[Date Prev][Date Next][Thread Prev][Thread Next][Date Index][Thread Index]
Re: Finding Feeds
> > My point here was being able to find THIS ONE ITEM in a feed.
> > Presuming you're viewing a single item then the meta-data would
> > indicate where to find this ONE item in a feed. If you were
looking
> > at a number of items, a la Slashdot's opening screen, then you'd
most
> > likely want the entire feed (or just the currently view scope).
>
> I am missing your point ;) Couldn't a particular item be identified
> by the tuple of the feed URI and the item URI, like
>
> ( "http://example.com/feed.rss", "http://example.com/item5.html")
>
> ? This might be serialised in the HTML for the page something like
>
> <link rel="rss-feed" href="http://www.example.com/feed.rss">
> <link rel="rss-item" href="http://example.com/item5.html">
>
> so you could the find the rss-item in the rss-feed.
>
> Or is it a matter of just putting IDREFs in the RSS, like
>
> <item id="5">
> ...
> </item>
>
> and then linking to http://example.com/feed.rss#5
> (yeah, yeah, this should be XPointer, but the idea is there)
>
> If you identify by URI, it's guaranteed unique, except that if you
> have multiple items referring to the same URI in the feed, they'll
> 'overwrite' each other. If you use IDREFs, it's unique within the
> *current* view of the feed, but not outside of it (unless the server
> guarantees them to be unique over time, like an ETag in HTTP).
>
> > The missing link in my idea is that feeds don't generally support
the
> > idea of one item being located this way. Take it one step
further
> > and give me a way to grab the XML data for the item instead of
the
> > HTML presentation.
>
> Can you give a real-world example of how you'd want to use this? I
> might be confusing a few different threads here...
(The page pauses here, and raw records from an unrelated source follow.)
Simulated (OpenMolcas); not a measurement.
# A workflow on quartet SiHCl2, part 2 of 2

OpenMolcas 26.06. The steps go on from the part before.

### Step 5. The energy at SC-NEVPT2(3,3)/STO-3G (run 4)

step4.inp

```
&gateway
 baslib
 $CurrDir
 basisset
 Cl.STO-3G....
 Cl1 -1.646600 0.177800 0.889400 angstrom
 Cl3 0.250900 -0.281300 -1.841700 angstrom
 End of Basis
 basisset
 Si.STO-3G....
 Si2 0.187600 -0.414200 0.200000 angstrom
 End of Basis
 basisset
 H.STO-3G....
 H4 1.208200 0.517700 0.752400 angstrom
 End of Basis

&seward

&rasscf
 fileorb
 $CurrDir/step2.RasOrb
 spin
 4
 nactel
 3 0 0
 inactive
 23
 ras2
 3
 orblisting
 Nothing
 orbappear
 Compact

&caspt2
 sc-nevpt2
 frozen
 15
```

Let's take it from the top, shall we? You're looking at a page that
contains news items. You'd like to know if it has a feed available.
Something in the page is available for your enlightened browser to
determine the feed source. That would satisfy your browser idea and
I think it's a good one.
To go another step, let's say you wanted to redirect one of the items
on the page to some other destination. Be that destination a mail
message, a blog, an instant message, aggregator or some other
destination. How do you extract that message without resorting to
some very imprecise scraping? This is where I'd like to be able to
get 'back' to the source of the data using a programmatic interface.
In order to keep the web pages 'lightweight' it seems like it would
be better for this no to be a mass of meta-data tacked into the
HTML. I'd like the page to have an XML source URI and an item
identifier to be applied against it.
Some reasons for wanting this are to get to more data than might be
shown on the HTML view. If I'm on a WAP phone, for example, but I
want to redirect the full feed material to an aggregator. Scraping
just the HTML would leave out a LOT of material. Sending it as meta-
data would overwhelm the memory in the phone. (AvantGo limits
anyone?). But if the phone supported detecting this source meta-data
and had a way to push that, well, then we'd be getting somewhere!
Don't let the data die.
Stop pushing it into presentation formats only to be poorly scraped.
Provide a way to get back to the original data in an XML format.
You raise a good point about the identifier not being feed-oriented.
Making it unique within the feed seems like a reasonable start.
Forcing global uniqueness doesn't seem necessary and would probably
irritate too many people. Using a GUID isn't hard but that's another
debate.
This wouldn't be very hard to code. Most of the stuff is coming out
of databases now. They've usually got some form of ID on the
record. Put that into a meta-data structure inside the HTML. Put
the source URI in the page itself. Put the item ID in a meta-tag
with the item. Browsers support scripting that can extract this data.
Then put a SOAP interface or even simple CGI that will return the
data in XML.
-Bill Kearney